[CODE4LIB] Solr for Internal Searching

2008-08-05 Thread Cloutman, David
Today my boss asked me to come up with a solution that would let us
index and search our intranet. I was already thinking of using Solr on
our public Web site we are building, and thought this might be a good
opportunity to knock two items off the to-do list with the same
technology. I know there was a preconference session on Solr this year,
and I have the sense that this is gaining traction in the library
community. Is there any reason why I shouldn't do this?

Thanks,

- David



---
David Cloutman [EMAIL PROTECTED]
Electronic Services Librarian
Marin County Free Library 

Email Disclaimer: http://www.co.marin.ca.us/nav/misc/EmailDisclaimer.cfm


Re: [CODE4LIB] Solr for Internal Searching

2008-08-05 Thread Bess Sadler

Hi, David.

I think solr is great, and I use it all the time and can highly  
recommend it. However, if what you have is mostly HTML pages, you  
might want to consider nutch (http://lucene.apache.org/nutch) instead.

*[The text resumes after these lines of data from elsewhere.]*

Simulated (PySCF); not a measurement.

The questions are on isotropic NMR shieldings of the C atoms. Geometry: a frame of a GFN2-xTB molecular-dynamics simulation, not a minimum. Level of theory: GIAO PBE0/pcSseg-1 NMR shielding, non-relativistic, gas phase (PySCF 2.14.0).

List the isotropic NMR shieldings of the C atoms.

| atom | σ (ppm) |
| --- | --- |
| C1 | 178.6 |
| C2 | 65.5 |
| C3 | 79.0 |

Both solr and nutch are based on lucene, but nutch will give you more  
built-in tools for crawling your website. Use the right tool for the  
job and all that. :)


Bess

On 5-Aug-08, at 7:03 PM, Cloutman, David wrote:


Today my boss asked me to come up with a solution that would let us
index and search our intranet. I was already thinking of using Solr on
our public Web site we are building, and thought this might be a good
opportunity to knock two items off the to-do list with the same
technology. I know there was a preconference session on Solr this  
year,

and I have the sense that this is gaining traction in the library
community. Is there any reason why I shouldn't do this?

Thanks,

- David



---
David Cloutman [EMAIL PROTECTED]
Electronic Services Librarian
Marin County Free Library

Email Disclaimer: http://www.co.marin.ca.us/nav/misc/EmailDisclaimer.cfm


Re: [CODE4LIB] Solr for Internal Searching

2008-08-05 Thread Michael J. Giarlo
The nice thing about nutch is that it exposes an OpenSearch interface.
 So you can write your search-y webapps in any language that can speak
HTTP and XML, which both Java and PHP should be able to handle.  In
fact, I'd be surprised if both languages didn't already have
OpenSearch libraries.

nutch++

-Mike


On Tue, Aug 5, 2008 at 7:29 PM, Cloutman, David
[EMAIL PROTECTED] wrote:
 Thanks to both Roy and Bess, and anyone else who posts after I write
 this. I'll definitely have to look into nutch. Just to state my needs a
 little more clearly, I'm trying to keep our applications contained to
 Java and PHP solutions, if possible, as our machines are already
 configured to utilize those platforms.


 ---
 David Cloutman [EMAIL PROTECTED]
 Electronic Services Librarian
 Marin County Free Library

 -Original Message-
 From: Code for Libraries [mailto:[EMAIL PROTECTED] On Behalf Of
 Bess Sadler
 Sent: Tuesday, August 05, 2008 4:19 PM
 To: CODE4LIB@LISTSERV.ND.EDU
 Subject: Re: [CODE4LIB] Solr for Internal Searching


 Hi, David.

 I think solr is great, and I use it all the time and can highly
 recommend it. However, if what you have is mostly HTML pages, you
 might want to consider nutch (http://lucene.apache.org/nutch) instead.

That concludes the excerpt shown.